Did you ever go to a middle school dance? Remember how the whole school showed up, but the boys and girls each stuck to their own sides? Even as adults, how often do we go to a friend’s house, and the men gather around the barbeque while the women gather in the kitchen? What we have here is a classic representation of diversity and inclusion: People from different sides of life gather in the same place, but they do not share the same conversations or engage in discussion with the people who are less like them. We see diversity, but not inclusion.

Diversity and inclusion is a hot topic these days. The U.S. is more diverse now than it’s ever been, and we know that companies benefit from embracing a diverse workforce. Where we really need work is around inclusion. It’s not enough to show up to the party. It’s important that we all dance together.

So, where is the work to embrace diversity and be inclusive? Why is it so difficult to build an inclusive work culture, and what work can we do now to move in that direction? The real work is in improved communication. It’s important to work on how we communicate with each other and how we see each other – on how we avoid boxing ourselves and each other in.

What does this mean? How many times have we heard people say things like, “I don’t think that’s a problem, and we need to focus on more pressing things” or, “This is great, but we’re not ready for it” or, “I don’t understand where you’re coming from, and this is the way we need to do things” or, “No need to get so emotional” or, “You’re taking this too personally”?

When we dismiss someone’s input or point of view because we don’t understand it, we’re shutting that person out and avoiding a conversation that would allow us to come to an understanding. We don’t encourage discussion by asking that person why they think the way they do or what has influenced their perspective on the issue at hand. We shut each other out, and we internalize the way we feel about the situation rather than allowing ourselves to embrace the initial discomfort and have the conversation.

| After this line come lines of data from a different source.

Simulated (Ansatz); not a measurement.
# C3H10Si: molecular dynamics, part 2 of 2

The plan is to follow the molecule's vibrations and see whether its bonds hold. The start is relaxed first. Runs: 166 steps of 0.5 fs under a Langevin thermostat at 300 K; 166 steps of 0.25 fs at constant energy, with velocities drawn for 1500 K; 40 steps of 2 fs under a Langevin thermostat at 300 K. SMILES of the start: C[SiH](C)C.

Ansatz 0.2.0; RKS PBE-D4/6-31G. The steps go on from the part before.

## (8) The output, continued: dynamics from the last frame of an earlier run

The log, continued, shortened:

As a child and adult, I have been constantly bullied. I was told that my gums were too big, my neighborhood wasn’t the best, I was too empathetic, I was too radical in my ideas, I was too direct, and on and on. To be clear, I embrace feedback and value understanding how other people react to the things I say and do. But it’s important to think about where this feedback is coming from. Why am I being told I’m too direct? Why do people say my ideas are too radical? Would they say the same thing if anything about me were different? It’s this last question that influences the context of the feedback, and it’s where the conversation should begin.

Humans are visual beings. We have a tendency to put ourselves and each other in boxes based on what we look like, and we learn this strategy from an early age. Our instincts tell us that anything that doesn’t look like us is dangerous. We have the privilege of being evolved beings, and we have the capacity to see through that misperception – to understand that people who look different from us are not much different from us. We just need to practice that belief and have the conversation with the person who is different to understand their perspective.

The key to progress on inclusion is to close our eyes and listen – listen to what people are saying instead of looking to debunk what they say based on their color, gender, marital status, job, etc. I feel a rise in potential for this change with the increasing popularity of podcasts. We have more opportunities to learn about a topic by listening to someone talk about it. With podcasts, we’re not distracted by visuals, and we can just listen to the words the person is saying, what they’re not saying, and the perspective and insight they bring to the topic.

We need to stop only looking to what we know, and we need to have more conversations with people to learn about what we don’t know. Actively listening to each other leads to education. You don’t have to agree with everything you listen to, but here’s my challenge to you: Infer. Use what you’re listening to and what you’re educating yourself on to infer why this person is telling you something, why it matters and what you can learn from it.

Diversity and inclusion is the output of a human workplace and constant open communication. As you meet new people and form new connections, ask yourself, “Am I learning, or am I judging?” When you disagree with someone, ask yourself if you really understand their point of view or if you’re focusing on making sure they understand yours. When we shed the habit of judging others, we give the gift of truly knowing and understanding who they are and who you are as people. This gift allows both of you to form an understanding and drive inclusive conversations. Think back to that middle school dance. When everyone is included, and when everyone makes a contribution, the dance floor is alive.